A leading travel industry lawyer believes the government’s flight-plus regulations will bring airlines into the Atol scheme despite Department for Transport (DfT) insistence that this requires primary legislation by Parliament.


Peter Stewart, a partner at Field Fisher Waterhouse, drops this bombshell in an editorial in the September issue of Travel Law Quarterly, published today. He describes the view that the Atol scheme can be extended solely by primary legislation as a “fallacy” and insists “flight-plus, surprisingly and inadvertently, does include airlines”.


Stewart writes: “There is no regulation which specifically states . . . that operators of an aircraft are excluded from the Flight-Plus provisions. It may be that the architects of Flight-Plus believe airlines are excluded . . . [However] it is incontrovertible that airlines fall within flight-plus.”


Stewart is a leading expert on Atol having successfully represented Abta in legal cases against the CAA’s implementation of the protection and Travel Republic when it faced criminal proceedings for alleged breaches of the law. An extract from his argument has been published on travelweekly.co.uk today (September 13), along with a link to the full article.


If Stewart is right, the DfT faces a choice between changing the draft regulations – and delaying implementation – or risking a legal challenge. He told Travel Weekly: “Airlines are subject to flight-plus. The draft regulations do include airlines. If an airline sells a flight-plus holiday, the carrier will be responsible to the customer.


“The draft regulation document does not exclude airlines from the definition of a flight-plus arranger. If the DfT wants to exclude them it would have to say ‘an airline is not a flight-plus arranger’.”


He added: “Nobody has raised this before. The government has several options. It can choose to ignore this, it can take the view that I’m wrong, or it can amend the regulations.”


A change to the regulations at this stage would leave the consultation on reform – due to end on Thursday – open to challenge on the grounds of not being “genuine”. The only way to avoid that would be to hold a fresh consultation, pushing back the flight-plus start date.

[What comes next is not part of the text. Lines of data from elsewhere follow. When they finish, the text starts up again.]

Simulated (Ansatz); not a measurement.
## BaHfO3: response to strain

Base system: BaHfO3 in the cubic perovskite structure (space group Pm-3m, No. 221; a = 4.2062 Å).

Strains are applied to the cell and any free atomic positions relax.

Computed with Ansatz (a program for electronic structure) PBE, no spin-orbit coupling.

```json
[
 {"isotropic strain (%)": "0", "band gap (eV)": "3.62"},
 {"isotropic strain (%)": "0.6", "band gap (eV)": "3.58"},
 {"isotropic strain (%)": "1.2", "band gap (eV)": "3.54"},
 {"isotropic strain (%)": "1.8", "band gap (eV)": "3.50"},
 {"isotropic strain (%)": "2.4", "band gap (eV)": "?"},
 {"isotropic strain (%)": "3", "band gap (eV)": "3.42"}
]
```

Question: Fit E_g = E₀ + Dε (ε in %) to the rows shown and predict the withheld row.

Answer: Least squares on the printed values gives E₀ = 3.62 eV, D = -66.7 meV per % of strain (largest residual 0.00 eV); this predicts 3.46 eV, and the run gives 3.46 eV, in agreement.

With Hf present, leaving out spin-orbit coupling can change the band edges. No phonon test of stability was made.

Stewart said: “I suspect the DfT and Civil Aviation Authority believe the draft regulations do not cover airlines. I think that is a mistake. They may believe airlines cannot be included in flight-plus because that would be ultra vires [beyond the authority of the regulations]. I’m not convinced that is correct. It is debatable whether a carrier could seek to avoid a claim on those grounds.”


Vantage professor of travel law David Grant, who publishes the Travel Law Quarterly, said: “The repercussions are staggering. For years, tour operators have wanted airlines brought within the Atol provisions. If Peter Stewart is right, we have all been guilty of thinking primary legislation was needed when it wasn’t.”